When Barbara Strother, co-author of Living Abroad in China moved to Beijing 14 years ago, something from her childhood came back to haunt her: dinosaurs. "I didn’t realize just how much China was affecting me until one night I had a nightmare that I often had as a child," recalled Strother. "Dinosaurs were outside the house and it was unsafe to go out."
Strother found having this dream both amusing and confronting. "It revealed to me what I had dealt with as a shy child and what I was dealing with in adjusting to the culture in China – those dinosaurs represented the strangers that scared me."

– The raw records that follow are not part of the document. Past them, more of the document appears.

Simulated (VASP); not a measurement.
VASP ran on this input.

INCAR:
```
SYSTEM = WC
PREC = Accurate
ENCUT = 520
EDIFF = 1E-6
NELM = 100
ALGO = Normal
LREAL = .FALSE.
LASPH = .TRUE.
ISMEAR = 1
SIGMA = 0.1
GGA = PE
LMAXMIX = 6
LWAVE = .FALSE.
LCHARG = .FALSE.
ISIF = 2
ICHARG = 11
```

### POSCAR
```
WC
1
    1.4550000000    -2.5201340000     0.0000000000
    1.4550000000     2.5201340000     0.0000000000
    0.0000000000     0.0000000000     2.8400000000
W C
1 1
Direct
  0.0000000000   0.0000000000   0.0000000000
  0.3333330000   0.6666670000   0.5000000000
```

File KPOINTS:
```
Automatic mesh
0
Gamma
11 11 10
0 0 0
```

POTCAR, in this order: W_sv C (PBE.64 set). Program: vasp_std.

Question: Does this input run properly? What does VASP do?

the honeymoon period After the initial allure of living abroad, we often succumb to feelings of anxiety, fear and unease. This is completely normal and nothing to be ashamed of. It’s part of culture shock. After your honeymoon phase in a new country is over – that stage when you see everything in a romantic light – your new surroundings can feel unsettling, overwhelming, and undesirable.
Experts who study culture shock refer to this as the negotiation phase. It’s a time when apparent differences in culture – the same ones that were once endearing – begin to seem strange and offensive. Yes, the honeymoon is over, and it will take some effort to get over those cross-cultural hang-ups.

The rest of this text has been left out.